Two tanks A and B, are connected by a tube which runs from the bottom of A to th
ID: 2962138 • Letter: T
Question
Two tanks A and B, are connected by a tube which runs from the bottom of A to the top of B (the top of tank B is below the bottom of tank A). Initially each tank contains 100L of pure water. If a brine solution containing 1 gm/L of salt enters the top of tank A at the rate of 5 L/min, and leaves at the same rate, whereas the flow rate out of the bottom of tank B is 4 L/min, write down equations for the amount of salt in tank A and tank B after t min (Hint: you will need variables x(t) and y(t) to specify the amount of salt in each tank at time t min). Do not attempt to solve the equations!
Explanation / Answer
Let x(t) grams and y(t) grams to be the amount of salt in each tank at time t min.
Balancing mass flow of brine around tank A.
rate of inflow of brine = rate of change in amount of salt in tank A + rate of outflow of brine
rate of inflow of brine = (1 gm/L )* (5 L/min)
rate of change in amount of salt in tank A =dx(t)/dt
rate of outflow of brine = concentration of brine in A at time t * rate of at which solution leaves A = (x(t)/100 L )* (5 L/min) = x(t) / 20 (g/min)

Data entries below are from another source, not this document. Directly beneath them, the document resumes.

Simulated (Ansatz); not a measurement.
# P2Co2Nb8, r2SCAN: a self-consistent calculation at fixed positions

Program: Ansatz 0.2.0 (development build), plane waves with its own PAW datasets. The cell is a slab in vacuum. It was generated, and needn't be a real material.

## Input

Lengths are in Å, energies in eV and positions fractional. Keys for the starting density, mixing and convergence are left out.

(1 gm/L )* (5 L/min) = dx(t)/dt + x(t) / 20
5 = dx(t)/dt + x(t) / 20
dx(t)/dt + 0.05* x(t) -5 = 0
For tank B,
rate of inflow of brine in B = rate of change in amount of salt in tank B + rate of outflow of brine
rate of inflow of brine in tank B = rate of outflow of brine from tank A = x(t) / 20 (g/min)
rate of change in amount of salt in tank B =dy(t)/dt
rate of outflow of brine = concentration of brine in B at time t * rate of at which solution leaves B = (y(t)/100 L )* (4 L/min) = y(t) / 25 (g/min)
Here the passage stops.